2012 marks the 50th anniversary of the implementation of the EU’s Common Agriculture Policy (CAP), described rather pompously by the European Commission as “a cornerstone of European integration” – well, it is true that farming has done a lot more for the idea of Europa than the euro has.

CAP “has provided European citizens with 50 years of food security and a living countryside”, the celebratory website has explained. The CAP remains the only EU policy where there is a common EU framework and the majority of public spending in all Member States comes from the EU budget, rather than from national or regional budgets, we are told. I should have expected the EU to ignore entirely the trifling matter of the steady impoverishment of European societies, especially the second and third tier Euro societies – which is particularly those countries beyond the EU-15. What has the CAP done for them, for the relative late-comers to the European idea?

But, the Eurocrats have said that “figures show that the CAP has helped see a steady increase in economic value, in productivity, and in trade, while also allowing the share of household spending on food to be halved”. Oh, that’s all right then – we were just looking at the wrong figures. Silly us.
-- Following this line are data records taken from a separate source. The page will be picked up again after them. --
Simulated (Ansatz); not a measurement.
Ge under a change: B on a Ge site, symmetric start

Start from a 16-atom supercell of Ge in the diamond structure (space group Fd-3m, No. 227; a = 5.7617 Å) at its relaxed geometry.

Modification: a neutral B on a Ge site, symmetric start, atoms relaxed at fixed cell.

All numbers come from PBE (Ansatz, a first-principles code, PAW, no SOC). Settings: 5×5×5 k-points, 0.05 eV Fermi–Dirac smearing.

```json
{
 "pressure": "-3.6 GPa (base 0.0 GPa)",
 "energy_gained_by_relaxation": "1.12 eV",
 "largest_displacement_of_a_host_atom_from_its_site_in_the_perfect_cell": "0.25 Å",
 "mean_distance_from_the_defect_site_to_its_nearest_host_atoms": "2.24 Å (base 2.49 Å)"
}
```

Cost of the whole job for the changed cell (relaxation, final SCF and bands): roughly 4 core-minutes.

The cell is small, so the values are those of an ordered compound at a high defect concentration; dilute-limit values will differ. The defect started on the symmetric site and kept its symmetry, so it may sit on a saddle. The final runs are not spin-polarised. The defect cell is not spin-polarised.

“The CAP is a policy that has always evolved to address necessary challenges,” the pomposity continues. For example, we are told that the reform process since 1992 “has seen a move towards much greater market orientation and away from trade-distorting support” – um, did we notice a few years ago that the average EU cow (or ox) receives more by way of subventions than quite a few of the poorer humans in ‘developing’ Asia, Africa, South-East Asia and South America? Oh, sorry, wrong figures again. Bother such troublesome data.

Being the dynamic and forward-looking CAP that it is, it has also taken “into account consumer concerns about issues such as animal welfare, and the doubling of the number of farmers within the EU (following enlargement from 15 to 27 Member States)”. There we are – that’s the first tier nod to the third tier EU lot, and said ruffians should be pleased.

In October 2011, the European Commission presented its latest proposals for further reforms – haven’t we been through all this before? more reform? are you chaps quite blind to what’s happening to your favourite currency while you’ve been reforming? or is it the very latest blend from the new ultra-snob coffee bistro in Brussels that’s to blame? – to the CAP.

What, pray, are these 50th anniversary, limited edition reforms all about? At “addressing the challenges of today and tomorrow: food security; climate change; the sustainable use of natural resources; balanced regional development; helping the farming sector cope with the effects of the economic crisis and with the increased volatility of agricultural prices; and contributing to smart, sustainable and inclusive growth in line with the Europe 2020 strategy”.

Alea jacta est, and especially those so for farmers and their families who live somewhere between EU15 and EU27, for this is a signal to tighten their already painfully tight belts, and salt what remains of the day’s spud.

Milestones of History of CAP (provided by the EU)

Back in 1962, several key dates marked the beginning of the CAP:
• On 14 January 1962, after 140 hours of negotiations (the first European agricultural marathon), the Council of Ministers of the Six took the decision to proceed to the second stage of the transition period, to establish common agricultural market organisations for each product, to apply specific competition rules and to create a European Agricultural Guidance and Guarantee Fund (EAGGF).
• 4 April 1962:  Following a second agricultural marathon, the texts of the regulations were adopted by the Council.
• 20 April 1962: The texts were published. The date that they came into effect depended on the start of the market season: for instance, for the common market organisation for cereals, eggs, poultry, meat and pork the date of entry into effect was 1 July 1962.
• Among the key dates since then:
• 1962: The Common Agricultural Policy (CAP) is born! The essence of the policy is to provide affordable food for EU citizens and a fair standard of living for farmers.
• 1984: Milk quotas – Specific measures are put in place to align milk production with market needs.
• 1992: “Mac Sharry” reform – The CAP shifts from market support to producer support. Price support is replaced with direct aid payments. There is increased emphasis on food quality, protecting traditional and regional foods and caring for the environment.
• 2000: The scope of the CAP is widened to include rural development. The CAP focuses on the economic, social and cultural development of Europe with targeted multi-annual programmes, designed at national, regional or local level.
• 2003: “Fischler/Mid-term Review” reform – CAP reform cuts the link between subsidies and production. Farmers are more market oriented and, in view of the specific constraints on European agriculture, they receive an income aid. They have to respect specific environmental, animal welfare and food safety standards.
• 2004 & 2007: EU farming population doubles, following recent enlargements with 12 New Member States. EU’s agricultural and rural landscape changes as well.
• 2012: New CAP reform negotiations to strengthen the economic and ecological competitiveness of the agricultural sector, to promote innovation, to combat climate change and to support employment and growth in rural areas.